> "Drink thy tea, Celehar," I said impatiently to myself, "and cease repining."
reading and loving: The Witness For The Dead.
When I stumbled on the fact that Goblin Emperor had a sequel, I knew Monette would take it in a direction I didn't expect, but a detective novel really blindsided me. MC is from an order of clerics able to see the fading thoughts of fresh corpses. They solve crimes.
Goblin Emperor is a real feat, an exquisitely intricate court politics gossip-jostling of a fantasy novel where the action duels are done with sassy turns of phrase, yet it's clear and thrilling enough to be considered YA, and the MC survives, eventually revolutionises, all the cynicism and elaborate backstabbing of the nest of vipers by virtue of being a kind and gentle :goodboy: who actually cares about others. Also a goblin.
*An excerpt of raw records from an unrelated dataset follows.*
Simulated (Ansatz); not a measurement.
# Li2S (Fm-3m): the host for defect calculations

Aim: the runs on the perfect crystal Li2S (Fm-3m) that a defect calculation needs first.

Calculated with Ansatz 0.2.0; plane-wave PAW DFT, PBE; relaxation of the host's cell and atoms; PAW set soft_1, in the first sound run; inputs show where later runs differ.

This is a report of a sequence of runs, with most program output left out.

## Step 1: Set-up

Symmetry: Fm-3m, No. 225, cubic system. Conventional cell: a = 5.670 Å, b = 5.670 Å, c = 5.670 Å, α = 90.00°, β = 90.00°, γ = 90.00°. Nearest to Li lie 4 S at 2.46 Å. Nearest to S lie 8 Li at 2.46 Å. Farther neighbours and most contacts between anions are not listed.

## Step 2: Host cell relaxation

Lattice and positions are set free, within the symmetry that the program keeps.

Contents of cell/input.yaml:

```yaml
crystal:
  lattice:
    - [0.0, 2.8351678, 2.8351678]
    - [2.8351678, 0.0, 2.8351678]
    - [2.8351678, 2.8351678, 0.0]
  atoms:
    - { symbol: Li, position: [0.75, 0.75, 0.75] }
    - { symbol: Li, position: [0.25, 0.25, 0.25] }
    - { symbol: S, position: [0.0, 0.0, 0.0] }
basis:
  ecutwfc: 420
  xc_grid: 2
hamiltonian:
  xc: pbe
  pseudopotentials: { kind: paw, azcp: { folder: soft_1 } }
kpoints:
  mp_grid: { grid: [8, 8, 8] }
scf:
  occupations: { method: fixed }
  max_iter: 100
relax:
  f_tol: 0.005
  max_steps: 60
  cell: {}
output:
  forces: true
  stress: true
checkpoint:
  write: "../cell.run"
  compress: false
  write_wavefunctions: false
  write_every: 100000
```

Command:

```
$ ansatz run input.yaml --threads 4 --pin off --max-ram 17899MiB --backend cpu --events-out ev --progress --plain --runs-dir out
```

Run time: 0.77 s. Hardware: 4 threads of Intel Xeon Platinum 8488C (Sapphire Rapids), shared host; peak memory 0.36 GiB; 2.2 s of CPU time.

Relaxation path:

The Witness For the Dead twists the approach; Thara Celehar is elvish (=white), blunt like a brick, classicaly hard-boiled, very gay, and very, very tired. He feels like three times his age, yet as we see Et'uverazian working classes for the first time through him, he never fails to warm your heart in the same way that Maia did, reminding you that people can be good actually. (Even when they're grumpy. You'd be grumpy too in his place. He dreams the dreams of ghosts, and his boyfriend is dead.)
Monette has a lot of fun with genres in this one; while GE is 100% courtly intrigue here we have procedural, steampunk, horror, opera drama flipping though like channels, and I really admire that the tropes are engaged in a 100% sincere, wholehearted way. Also there's this thing with a mustard yellow cloak that's just, ok spoilers, but it's absolutely hilarious. What I like the most is how the thick formalism and rigid hierarchies we saw in GE are still around, interacting with general society in interesting ways. Celehar is good and kind in a way that his funereal disposition belies, and it's cathartic to share in his seething contempt for the politics of power, but he's not immune to class and race prejudice either, so there's a lot of social issues you read between the lines, in what his assumptions imply. Monette repeats the impressive feat of linguistic necromancy that she pulled off in GE: everybody speak in "you" for formality, first-person "we/you" for extra courtesy along with complex titles, so that by the time way deep in the novel that there's an informal scene for a change and they drop to I/thou, thee/thou pronouns _feel_ intimate and casual again.
And yeah we get more Et'uveraz—sorry I'll write in the way Monette originally intended, diacritics make complete philological sense here fuck the editors—but I'm not sure we can see much more of the language, it's hard to tell in audiobook format but it feels like GE's setting lend itself off a lot more to contextualised language samples. I was obviously hoping that the sequel would be set in Bariz'an, but it's still elvenlands and at least as far as I've read of it, I don't think we're getting much Bariz'eise out of this one. Oh well, at least the audiobook narrator doesn't botch the Et'uverazian aspirates (the narrator does a growling voice for Ot'ala Celehar's dialogue, but clears it for his inner first-person narration; I wish the whole thing was growly through and through).
For a while now I've been pondering about my love for detective novels, and how they could be rescued from their roots as union-busting copaganda (read on the Pinkertons for more on this). The premise of an investigator uncovering secret harm doesn't have to buy into the values of punitive justice or the prison system, and the classic detective doesn't have to be a cop, it can punch up too, it can centre the needs of the harmed too (a lot of good comics in the genre are about journalists, for ex.). Celehar isn't a priest just as a fantasy reskin for Philip Marlowe. He has a calling, he's been touched by the numinous, and vulnerable though he is (physically and socially), he'll fight tooth and nail for those who come desperate for aid, on conviction alone when all hope fails—because it is the right thing to do; the moral strenght of the Chandlerian detective makes perfect sense, more sense even, for a cleric. This also brings a sense of solidarity into it; you never get the sense that Celehar is into it to punish or outsmart evildoers, he witness for the dead because someone ought to.